The Misfits: A Film by John Huston, 1961
Marilyn Monroe, Clark Gable, Montgomery Clift, Eli Wallach
The Misfits is very famous for other things besides the film itself. And to me, that is just chitter-chatter and has nothing to do with the quality of the work. The only noticeable thing is the soft focus on Marilyn Monroe’s face while talking to Clark Gable in his kitchen. It’s a sharp focus on his side of the world, but she and the background are blurry. Beyond that, this film deals with masculine men at the end of their rope and hope. Monroe’s character is an emotional anchor where all three, Gable, Montgomery Clift, and Eli Wallach, are pulled into her Universe, even though they live in a somewhat waiting area before death.
Arthur Miller’s script is tight, and John Huston does an excellent job placing the camera in the right place and letting the actors swing in their fashion and pace. It’s fascinating to watch Clift work with Old Hollywood, such as Gable and John Wayne, a decade earlier. He’s like a male ballet dancer, and he’s there to support the others and catch them if they fall.
The film is about social change and the dying breed of ‘dudes’ who are not needed, nor will they be missed. On one level, it can be about Capitalism as they are on the lower end of the economic pile and deeply wounded as time runs out for them. Monroe’s character I find to be sensible in that she has an understanding of this horrific world fading out. And, of course, it is Hollywood, so there is that false ending because, in real life, all these characters would drink themselves to death. Even the horses are disappearing. There is no out, even if they realize their path to nothingness.

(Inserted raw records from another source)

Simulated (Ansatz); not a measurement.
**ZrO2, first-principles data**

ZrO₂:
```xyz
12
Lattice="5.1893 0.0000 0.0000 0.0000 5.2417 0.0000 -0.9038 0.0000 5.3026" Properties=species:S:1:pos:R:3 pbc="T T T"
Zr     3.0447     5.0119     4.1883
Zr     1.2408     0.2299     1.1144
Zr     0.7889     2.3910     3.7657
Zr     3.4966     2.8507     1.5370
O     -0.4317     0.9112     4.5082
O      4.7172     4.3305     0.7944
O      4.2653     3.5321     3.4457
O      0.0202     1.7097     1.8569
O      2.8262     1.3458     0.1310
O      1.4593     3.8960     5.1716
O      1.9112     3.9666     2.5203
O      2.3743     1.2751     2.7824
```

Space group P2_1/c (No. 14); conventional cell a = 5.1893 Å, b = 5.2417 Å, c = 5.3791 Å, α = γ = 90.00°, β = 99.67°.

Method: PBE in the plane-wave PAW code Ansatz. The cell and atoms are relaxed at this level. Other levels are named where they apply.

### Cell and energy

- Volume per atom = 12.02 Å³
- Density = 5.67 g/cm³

She's the Real Deal in this in every way. Not to mention the soundtrack by Alex North, Tosh!
A whole 'nother post...
The image of a tiny Monroe screaming her isolation ([her husband] "did not know I was there") but from a great distance near the end was powerful. The old world is indeed dying out--sort of reminiscent of the film "Hud" (and McMurtry's novel) as the older ranchers waited for the oil rigs to replace them. But there is more here than approaching doom--there is also stoic perseverance, andeven an inner joy flickering but alive, as long as the folks are.